Monday, January 26, 2009

Bill Kristol and New York Times Part

Former New York Times columnist John Tierney was a source of great entertainment to me. Tierney urged Americans to buy more foreign oil and not recycle.


After you fill up your tank, twist the rear-view mirror so you can gaze at yourself. Repeat these words: ''I'm good enough, I'm rich enough, and doggone it, people in the Middle East like my money.''


Doggone it, I miss Tierney. I know the New York Times felt Tierney's column destroyed the newspaper's credibility. In Tierney's defense, the wordsmith penned comedy classics. The humor in Tierney's column was unintended. That only makes the reading experience more rewarding.

Parting Is Such Sweet Sorrow

The New York Times feared being labeled part of the so-called liberal media. The newspaper hired Times Bill Kristol. Members of the newsroom wondered why the Times would hire a writer that accused the publication of treason.

Kristol's columns were one disaster after another. The pundit wrongly attributed a Michael Medved quote to Michelle Malkin. Kristol cited a Newsmax bogus story of Barack Obama attending Rev. Jeremiah A. Wright's " "white arrogance" sermon." Obama was in Miami, at the time. Kristol printed a retraction.


In this column, I cite a report that Sen. Obama had attended services at Trinity Church on July 22, 2007. The Obama campaign has provided information showing that Senator Obama did not attend Trinity that day. I regret the error.


The most troubling aspect is a Times columnist using Newsmax and Michelle Malkin as source material. A college professor would laugh at this garbage in a research paper. The New York Times publisher Arthur Sulzberger Jr. rewarded these faulty research skills with a contract.

Less than a month left in the presidential campaign, Kristol urges John McCain "fire his campaign." Sarah Palin negative polling numbers hurt McCain. Kristol publicly lobbied for Palin and predicted Palin will make gas prices plummet. Kristol wrote a Times column "A Star Is Born?"


I spent an afternoon with Palin a little over a year ago in Juneau, and have followed her career pretty closely ever since. I think she can pull it off. I’m not the only one. The day after the V.P. announcement, I spoke with an old friend, James Muller, chairman of the political science department at the University of Alaska, Anchorage. He said that Palin “has been underestimated over and over again. She took on the party and state establishments here in Alaska, and left them reeling. She’s a very good campaigner, a quick study and a fighter.”


Palin swung and missed badly. Kristol did too by incorrectly predicting Republican strategist Mike Murphy would rejoin the McCain campaign. Kristol's Times tenure is marked by poor fact-checking and wildly off-the-mark predictions. The Times did not renew Kristol's contract. At least Tierney was funny.
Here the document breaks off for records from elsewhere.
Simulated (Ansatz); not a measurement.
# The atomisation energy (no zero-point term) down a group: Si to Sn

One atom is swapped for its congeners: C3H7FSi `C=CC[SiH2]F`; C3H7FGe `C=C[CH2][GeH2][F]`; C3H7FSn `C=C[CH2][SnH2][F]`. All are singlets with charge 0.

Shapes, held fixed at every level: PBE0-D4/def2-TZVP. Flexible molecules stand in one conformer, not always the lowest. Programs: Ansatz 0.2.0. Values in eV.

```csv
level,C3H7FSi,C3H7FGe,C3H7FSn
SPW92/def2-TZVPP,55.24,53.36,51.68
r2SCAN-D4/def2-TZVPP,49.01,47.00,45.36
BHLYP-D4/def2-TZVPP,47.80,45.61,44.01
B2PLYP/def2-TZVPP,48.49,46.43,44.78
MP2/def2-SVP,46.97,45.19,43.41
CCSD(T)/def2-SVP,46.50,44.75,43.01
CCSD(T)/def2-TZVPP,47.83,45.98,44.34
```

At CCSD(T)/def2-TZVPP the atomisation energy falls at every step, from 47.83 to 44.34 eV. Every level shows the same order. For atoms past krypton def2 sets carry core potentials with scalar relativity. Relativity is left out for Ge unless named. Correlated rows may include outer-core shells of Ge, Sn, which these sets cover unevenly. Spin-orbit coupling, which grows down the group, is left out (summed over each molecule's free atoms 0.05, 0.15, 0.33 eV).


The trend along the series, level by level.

The training ground for conservative commentary is the Weekly Standard and National Review. The majority of these pundits have no prior journalism experience and previously worked as GOP strategists. (Kristol was Dan Quayle's Chief of Staff.) These pundits don't have investigative reporting skills or informed policy knowledge. They came through the GOP political machine and write for the GOP political machine. The kicker is Republicans have created their own media empire and have the audacity to accuse other media organizations of bias. Kristol failed as a Times columnist because he wasn't a columnist. Kristol was a press secretary for the RNC.